Friday, September 29, 2017


It's the birthday of Lizabeth Scott, born September 29, 1922 in Scranton, Pennsylvania to poor immigrant parents. Her  distinctive voice and seductive looks would make her a leading star of film noir in the 1940s and 50s.

She got her acting start at Marywood Seminary and Scranton Central High School performing in numerous school plays. Her mother wanted her to become a journalist, but Lizbeth threatened to enter a convent if she couldn't pursue her acting career.

After moving to New York, she won roles in vaudeville and Broadway shows but had trouble breaking into film. At one point she failed screen tests at Warner Brothers, International Pictures and Universal. One studio head said of her, "She'll never be a star, only a second leading lady." But others saw her potential. She got her first break starring in You Came Along opposite Robert Cummings. Other films followed.

Her third film, Dead Reckoning, helped establish her reputation as a femme fatale when she was paired with Humphrey Bogart in one of her finest roles.  Bogart played Rip Murdock who investigates the mysterious murder of his war buddy, Johnny. Scott played Johnny's wife, Coral . Mixed up in the story are a night club run by a gangster, an attempt to frame Rip for murder, assorted violence and questionable motives by Coral, who has plenty to hide.

Scott continued to receive roles in mostly noir films where her smoky voice and sultry appearance were a great asset. Many of Hollywood's leading men appeared with her: Burt Lancaster in Desert Fury and I Walk Alone, Charlton Heston in Dark City and Bad For Each Other, Dick Powell in Pitfall, Robert Mitchum in The Racket.

Her movie career was damaged by a tabloid article in 1955 with accusations that she was a lesbian. In the ensuing trial, she failed to win any damages against the publisher. But she continued to appear in television roles and a few films, including Pulp, one of her last roles, with Michael Caine and Mickey Rooney in 1972.

In 1957 she tried to recreate herself as a singer and even released an album of torch and romantic ballads through RCA Victor. But it was her only release.

“What you call film noir I call psychological drama. It showed all these facets of human experience and conflict - that these women could be involved with their heart and yet could think with their minds.”

- Lizabeth Scott

Friday, September 22, 2017

Writers Born Today - Gail Bowen

It's the birthday of playwright and mystery novelist Gail Bowen, born September 22, 1942 in Toronto. She developed an early interest in death in part because she learned to read by perusing the tombstones in Prospect Cemetery ( can't make this stuff up).

Fortunately, she turned this curiosity into a literary career, rather than become a serial killer. Her readers are very grateful. And the books are quite good, which is just icing on the cake.

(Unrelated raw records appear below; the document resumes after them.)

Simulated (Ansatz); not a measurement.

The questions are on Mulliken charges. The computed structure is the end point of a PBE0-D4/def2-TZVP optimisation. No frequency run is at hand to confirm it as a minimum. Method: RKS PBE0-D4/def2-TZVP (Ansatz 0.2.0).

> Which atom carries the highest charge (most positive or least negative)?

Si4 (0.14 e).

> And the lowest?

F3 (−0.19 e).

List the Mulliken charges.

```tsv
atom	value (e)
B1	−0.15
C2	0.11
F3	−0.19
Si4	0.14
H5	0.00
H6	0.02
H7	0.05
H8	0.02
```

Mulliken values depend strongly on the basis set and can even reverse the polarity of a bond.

Although she grew up in Toronto, her best selling mystery novels are set in Saskatchewan, in the west of Canada. Her protagonist is Joanne Kilbourn, a college professor and widow. Raising three teenagers would be enough to drive her (or anyone) to murder, but instead, she solves them. In 1995 she won the Arthur Ellis Award for A Colder Kind of Death, in which Joanne is a suspect. In 2009, she won the Derrick Murdoch Award for her contributions to the crime genre.

Her novels have been praised for tackling some weighty social issues, including racism and child prostitution, and also for her descriptions of the Canadian prairie. Several of the Kilbourn books have been filmed for television movies. Her latest in the series, The Winner's Circle, was released in August of this year.

“Joanne is really someone who, when she sees injustice or inequity, rolls up her sleeves and tries to do what she can to right what she perceives as wrong. I see that as a very Canadian attitude.”